The classical mode, hardly new to the world of fashion, is based on three ancient garments: the chiton, a dress consisting of two rectangular pieces of fabric sewn along the sides and pinned at the top to form shoulders; the peplos, a single piece of fabric curved around the body, fastened at the top with clasps called fibulae, and worn with a cuff made by folding over the topline; and the himation, a scarf, shawl, mantle, or large cloak made from a single rectangular piece of fabric. These three garments are what 1930s fashion designers, including Madame Grès and Madeleine Vionnet, used as inspiration for their modern designs.
The French designer Madeleine Vionnet was best known for introducing the bias cut to the world of fashion. The bias, achieved by cutting or draping cloth on a diagonal, provides an additional elasticity to the fabric. The resulting garments cling to the body and accentuate the natural female form. The wrap-style gown above, photographed by George Hoyningen-Huené, shows a particularly innovative dress design that fuses both the chiton and himation into a single gown. What would have been the himation, or mantle, has morphed into a narrow, continuous piece of cloth, wrapping around the torso and leaving long scarves in back.

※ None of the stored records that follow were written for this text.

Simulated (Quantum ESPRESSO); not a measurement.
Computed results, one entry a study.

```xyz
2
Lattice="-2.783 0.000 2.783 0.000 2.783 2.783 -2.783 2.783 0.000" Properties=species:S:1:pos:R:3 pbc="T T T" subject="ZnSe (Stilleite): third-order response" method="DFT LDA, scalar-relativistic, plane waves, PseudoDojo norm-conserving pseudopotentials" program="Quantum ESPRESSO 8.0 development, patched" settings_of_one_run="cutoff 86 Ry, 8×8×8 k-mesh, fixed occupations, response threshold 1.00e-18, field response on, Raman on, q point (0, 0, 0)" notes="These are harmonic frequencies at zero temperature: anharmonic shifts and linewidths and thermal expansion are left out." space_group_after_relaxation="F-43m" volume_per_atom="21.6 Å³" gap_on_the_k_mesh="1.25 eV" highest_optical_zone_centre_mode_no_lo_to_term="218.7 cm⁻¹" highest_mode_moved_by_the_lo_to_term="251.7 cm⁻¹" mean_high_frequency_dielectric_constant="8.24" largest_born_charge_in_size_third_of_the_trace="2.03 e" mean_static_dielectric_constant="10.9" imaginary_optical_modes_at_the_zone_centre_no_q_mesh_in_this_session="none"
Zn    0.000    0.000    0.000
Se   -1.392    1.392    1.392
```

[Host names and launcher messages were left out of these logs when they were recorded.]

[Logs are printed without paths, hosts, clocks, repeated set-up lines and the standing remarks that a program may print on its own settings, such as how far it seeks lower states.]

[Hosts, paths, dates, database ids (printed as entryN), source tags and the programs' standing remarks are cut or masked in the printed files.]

Mrs. Francis A. Wyman wearing a short ermine jacket, with unidentified model standing to her right wearing a bias-cut, wrap-style satin gown with fox-trimmed sleeves
Madame Grès was world-renowned for her pleated silk jersey gowns, designed without cutting fabric or pattern-shaping, just as ancient Greeks constructed their garments. Instead, she depended on draping and pleating fabric to achieve her desired effects. In the photograph above, a fashion model is dressed in one of Madame Grès’s handkerchief-weight draped creations and resembles a fluted Greek marble column. A similar dress, pictured below, sheds that linear sculptural iconography of antiquity and takes on more romantic connotations of classicalism when photographed outdoors. In this instance, the wind presses her gown against her body in a way that sensually reveals her feminine contours. And, as if she has materialized out of classical literature, she reaches towards the heavens with an extended arm like a triumphant goddess.
Photography is capable of further alluding to the goddess-figure with dramatic lighting and a natural, timeless-looking landscape, as the image below shows. Here, somewhat voyeuristically, we the viewers are privileged to glimpse a creature of divine female beauty in a private moment, even if only temporarily.
In the 1950s, fashion saw a return to cinched waists, petticoats, and hip padding. Simultaneously, fashion was experiencing a classical revival in dress, reminiscent of 1930s glamour. Madame Grès, who had championed the ability to shape a dress without pattern-cutting, adapted her work to fit the fashionable post–World War II “wasp-waist” silhouette. She did this by simply tacking her intricate pleats to a stiff under-bodice.

Model wearing white chiffon dress, banded at the waist to convey classical girdle techniques, and worn with mantle by Gunther Jaeckel

Model posing in the Metropolitan Museum’s Temple of Dendur, wearing an Egyptian-inspired beige dinner dress by Omar Kiam
The 1960s heralded an exciting time. As never before, sexual freedom and the civil rights movement pushed art, music, fashion, and society to the limits. And for the first time, designers were creating looks that matched young people’s enthusiasm. Vogue was bursting with brightly colored pages showing miniskirts, ultra-miniskirts, transparent PVC clothing, topless bathing suits, and sheer chiffon confections. As seen in the photographs below, women’s easier attitude toward nudity helped transform these much-reduced versions of the himation into a teasing, taunting garment of love and seduction.